“For years, corporate investors stuck to what were considered safe investments. Now we know that nothing is safe,” says Lee Epstein, president and CEO of Money Market One, a broker-dealer based in San Francisco that specializes in corporate cash. “You have to consider that the unthinkable can happen. It’s the new paradigm.”
And that uncertainty has reduced cash investing to pure defense. Hoarding is still going on, says George Zinn, treasurer of $60 billion Microsoft Corp., which has one of the largest cash chests ($24 billion) in the corporate world. “We see it in corporations that have drawn down their credit lines even though they have no immediate use for the funds,” he says. The turning point will come when de-leveraging has run its course and investors can stop selling good assets just to cover margin calls or get liquidity. “That is when stability will return, but nobody knows when that will occur,” he says.
Or whether “stability” is an old-paradigm concept. Corporate investors are rethinking their perception of the banking and investment infrastructure and how markets work, Zinn says. “For at least 20 years, investors felt sure they could be generally successful buying the dip or sticking with asset allocation strategies based on mean reversion. Now investors are really wrestling with whether that reality still is relevant.”
So for the foreseeable future extreme safety is in and return is out. “Companies still are willing to take very little risk with their cash and are settling for incredibly low rates,” reports Mike Gallanis, of Treasury Strategies Inc., which tracks corporate investment practices. “We definitely have not turned the corner yet.” For example, one university client with more than $1 billion in operating cash was earning its best return on insured bank CDs in the 2% range and was getting below 0.5% on other instruments in its portfolio, he reports.
In one sense, the flight to quality and accepting current low yields has reached irrational levels, Epstein says, “which creates real opportunities for rational investors to exploit distortions in the market. There are odd lots. There are bid-ask spreads. There are out-of-favor sectors. Spreads between Treasuries and agencies are abnormally broad. But it takes confidence to go there, and corporations were never investors first.”

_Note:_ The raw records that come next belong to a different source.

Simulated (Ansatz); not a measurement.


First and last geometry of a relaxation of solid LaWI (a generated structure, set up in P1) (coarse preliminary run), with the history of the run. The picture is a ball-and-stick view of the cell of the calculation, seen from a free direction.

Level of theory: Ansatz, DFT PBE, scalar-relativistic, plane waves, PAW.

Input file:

If the corner has not been turned, the bottom may have been reached. “The flight to quality is over and the market has stabilized,” says Ben Campbell, president and CEO of Capital Advisors Group, an institutional cash manager based in Boston. The flight was precipitous–prime money market funds took a 35% drop and U.S. Treasury funds surged by 47% last September as corporate treasurers rushed to get their cash into the safest possible places, he notes. And the exodus from prime funds, which had a heavy exposure to the financial industry, continued through October and November before flattening out in December, he adds.
The most recent numbers show Treasury funds down 7% and prime funds up 8%. “Confidence is starting to build in the money-fund arena,” Campbell says. “The market today is quite different than it was in early October, when the flight was in full swing.”
The use of funds themselves has taken a hit as corporate investors have moved to separate account management to gain visibility into just what they are holding, Campbell says. “Investment portals really don’t give a lot of background information on the risk and credit processes used by the money funds,” he observes. And there has been a strong trend away from buying securities from broker-dealers to relying more on investment advisers, he adds.
Most of Epstein’s clients are in money funds, but some are in a new program that provides up to $50 million of FDIC insurance per account. A third group–the smallest by far–still is investing in discrete securities like commercial paper and municipals.
For cash-rich companies that stratify their cash holdings in multiple portfolios, only short-term cash has been radically affected. “Longer-term portfolios have mostly stayed with their benchmarks, as they were designed to do,” Campbell reports.
Encouraging signs of market stability don’t mean investors are ready to start taking measured risks again to get any kind of significant return. “Nobody feels smart,” Campbell says, “so we haven’t seen much smart shopping yet”–using cash to make acquisitions, fund capital-intensive expansions or launch ambitious R&D efforts. “People aren’t ready yet to put that money back to work,” he notes.
It’s too soon for corporate investors to start spending their cash on core business opportunities, Zinn says. The real economy, especially in technology, has lagged in revaluing business assets. A flurry of acquisitions or new capital projects won’t happen until prices have bottomed out, which is at least another three months off, he predicts. Meanwhile, companies will continue to hoard cash, and to diversify and expand the number of banking partners, even sacrificing economies of scale, he adds.
Companies that are spending cash for strategic reasons are not expanding their businesses but buying back their stock, Epstein says. “The stock repurchases are not helping the stock and not helping the cash position. It’s the herd mentality at work. It would be better to spend the money on R&D, acquisitions or expansion.”
Not every treasurer is following the herd. Rick Moss is not hoarding cash, even though $4.5 billion Hanesbrands Inc., Winston-Salem, N.C, is highly leveraged. “We tested our $500 million revolving credit and found it solid. We have confidence in our bank group, so we rely on that revolver for liquidity and use any excess cash to pay down debt,” he says. With the gaping spreads between cash investment yields and the cost of debt, Hanesbrands is saving a lot more than it isgiving up.
With that confidence, the global company set up an in-house bank in Luxembourg to provide efficient intra-company netting and shrink cash balances. “In our business it’s easy to leave money in accounts around the world, but it adds up to significant money. It’s been a challenge for us to manage, but we’re doing it,” Moss says.
While the revolver provides critical assurance of liquidity, Hanesbrands only draws on it occasionally and has never had a material balance at quarter-end, Moss says. With the cash the company has been able to mobilize, it pays down the revolver first, then some of its term loans, he explains. It also has outstanding bonds.